New research aims to improve natural gas production

Posted by
On April 26, 2011

Natural gas is an abundant energy resource for the United States, but much of it remains trapped in shale or tight-sand formations. Researchers at Missouri University of Science and Technology hope to develop a way to extract that gas by studying the energy source at the molecular level.


Drs. Baojun Bai (left) and Yinfa Ma research slivers of shale formations using Ma’s custom-made single-molecule imaging system. The researchers are trying to better understand how natural gas flows in tight shale formations at the nanoscale level.

Dr. Baojun Bai, assistant professor of petroleum engineering, is leading the research, which involves looking at how natural gas behaves in these constricted environments. Working with Bai is Dr. Yinfa Ma, Curators’ Teaching Professor of chemistry, whose single-molecule imaging system will allow the researchers to examine the flow properties of natural gas on a small scale.

The U.S. Geological Survey estimates that tight sands and shale formations may hold up to 460 trillion cubic feet of natural gas, enough to meet current U.S. demand for nearly 21 years. (According to the Natural Gas Supply Association, Americans consume about 22 trillion cubic feet of natural gas a year).

But traditional methods of extracting natural gas will not work in these tight formations, Bai says.

“The problem is that the pore size is so small – only a few nanometers,” he says. In conventional natural gas reservoirs, the gas flows through pores that are a few micrometers in width.

The difference between nanometers and micrometers is significant. A single nanometer is one billionth of a meter. A micrometer is one millionth of a meter. That means that a micrometer is 1,000 times larger than a nanometer.

At the nanometer scale, materials behave differently. No one really knows how natural gas flows at that level, Bai says. So he, Ma and some Missouri S&T graduate students are trying to find out.

“We want an improved understanding of how the gas flows through the pore space – specifically, how natural gas in a nanoscale pore behaves,” Bai says. “The flow behavior will be different than the conventional behavior, but we don’t know how exactly.”

“With the novel single-molecule imaging system I designed, we can directly monitor the flowing behavior of natural gas, polymer solutions and surfactants in nano-pores, individually or simultaneously,” Ma says. “This can be used for new flow model developments and correlated with mathematical models developed by our project partners.”

The S&T researchers will also study how the materials used to crack shale in tight formations in order to extract natural gas – the fluids, polymers and surfactants – will affect gas flow. “We want to find out how to reduce the polymer and surfactant impact on the formation,” Bai says, “because its impact on the formation impacts the gas flow.”

The project is funded through a three-year, $1.2 million grant from the Research Partnership to Secure Energy for America under a U.S. Department of Energy contract. Through this grant and other funding from research partners, Bai and Ma’s team will study the effect of introducing those materials on “natural gas transportation properties” such as capillary pressure (the force required to squeeze natural gas through a pore), absolute and relative permeability (how well the gas flows through minerals), and non-Darcy flow (which results in turbulence).

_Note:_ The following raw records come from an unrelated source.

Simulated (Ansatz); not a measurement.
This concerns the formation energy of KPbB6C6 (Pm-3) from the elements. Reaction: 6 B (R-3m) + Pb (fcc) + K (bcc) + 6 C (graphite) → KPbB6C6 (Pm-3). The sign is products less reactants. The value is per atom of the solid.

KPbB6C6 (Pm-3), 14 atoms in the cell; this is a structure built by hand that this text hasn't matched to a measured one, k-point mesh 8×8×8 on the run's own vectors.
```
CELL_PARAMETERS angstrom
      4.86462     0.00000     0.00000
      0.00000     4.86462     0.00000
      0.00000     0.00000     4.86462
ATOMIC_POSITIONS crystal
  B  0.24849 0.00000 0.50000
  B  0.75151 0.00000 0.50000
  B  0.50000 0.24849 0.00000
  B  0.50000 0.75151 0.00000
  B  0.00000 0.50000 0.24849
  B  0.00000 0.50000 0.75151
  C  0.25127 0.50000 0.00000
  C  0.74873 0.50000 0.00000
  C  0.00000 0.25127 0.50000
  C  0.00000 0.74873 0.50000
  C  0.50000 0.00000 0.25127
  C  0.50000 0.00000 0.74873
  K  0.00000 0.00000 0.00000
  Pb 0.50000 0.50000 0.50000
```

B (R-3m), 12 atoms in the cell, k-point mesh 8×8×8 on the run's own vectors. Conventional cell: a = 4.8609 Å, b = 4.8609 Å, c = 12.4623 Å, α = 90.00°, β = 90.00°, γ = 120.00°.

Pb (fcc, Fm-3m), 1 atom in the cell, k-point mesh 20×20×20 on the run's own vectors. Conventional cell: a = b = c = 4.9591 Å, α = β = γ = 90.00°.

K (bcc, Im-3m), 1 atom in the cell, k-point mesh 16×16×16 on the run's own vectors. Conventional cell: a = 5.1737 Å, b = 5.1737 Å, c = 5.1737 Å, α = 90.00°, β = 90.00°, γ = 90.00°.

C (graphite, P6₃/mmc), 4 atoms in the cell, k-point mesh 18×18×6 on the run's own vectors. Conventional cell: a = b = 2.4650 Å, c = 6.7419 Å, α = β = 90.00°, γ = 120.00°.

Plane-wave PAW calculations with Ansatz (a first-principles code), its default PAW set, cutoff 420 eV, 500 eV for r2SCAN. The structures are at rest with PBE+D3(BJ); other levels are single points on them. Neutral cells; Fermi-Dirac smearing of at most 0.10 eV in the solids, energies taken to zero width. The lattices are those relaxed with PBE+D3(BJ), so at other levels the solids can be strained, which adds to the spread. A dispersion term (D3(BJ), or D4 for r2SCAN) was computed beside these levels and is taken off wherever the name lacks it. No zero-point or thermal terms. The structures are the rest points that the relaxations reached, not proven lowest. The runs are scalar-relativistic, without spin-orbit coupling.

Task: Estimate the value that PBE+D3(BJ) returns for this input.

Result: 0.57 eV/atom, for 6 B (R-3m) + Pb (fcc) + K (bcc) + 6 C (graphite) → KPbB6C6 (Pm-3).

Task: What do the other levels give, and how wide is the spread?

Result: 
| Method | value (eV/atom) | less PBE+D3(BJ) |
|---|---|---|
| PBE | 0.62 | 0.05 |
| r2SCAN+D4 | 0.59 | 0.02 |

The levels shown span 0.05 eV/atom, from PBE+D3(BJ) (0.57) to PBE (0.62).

Much of the work will take place in Ma’s laboratory, where the researchers will use Ma’s single-molecule imaging system to construct a 3-D model of pores in, for example, a shale natural gas formation. First, however, they will examine cross-sections of shale by using Missouri S&T’s focused ion beam microscope, or FIB, which is capable of magnifying objects up to a million times their actual size.

The shale samples will come from S&T’s partners on the project: two Houston-based firms, Baker Hughes (formerly BJ Services) and Hess Corp., and other shale-gas operators.

Once they have the FIB-created images of the pores from shale cross-sections, they will reconstruct the cross-sections to create their 3-D model.

“I expect that we can create a new mathematical model to predict the gas flow through the nano-level pores,” Bai says.

In addition, Bai and Ma hope to “comprehensively characterize the pore distribution in the shale, because not all of the rock is homogeneous,” Bai says.

The research should prove useful to the natural gas industry, says Bai, whose background is in enhanced oil recovery.

Working with Bai and Ma on the project are Malek Elgmati, a graduate student in petroleum engineering; Yongpeng Sung and Hao Zhang, both Ph.D. students in petroleum engineering; and Qihua Wu, a Ph.D. student in chemistry.

In addition to the $1.2 million RPSEA grant, the project is supported through Baker Hughes, Hess Corp., Missouri S&T and the Colorado School of Mines.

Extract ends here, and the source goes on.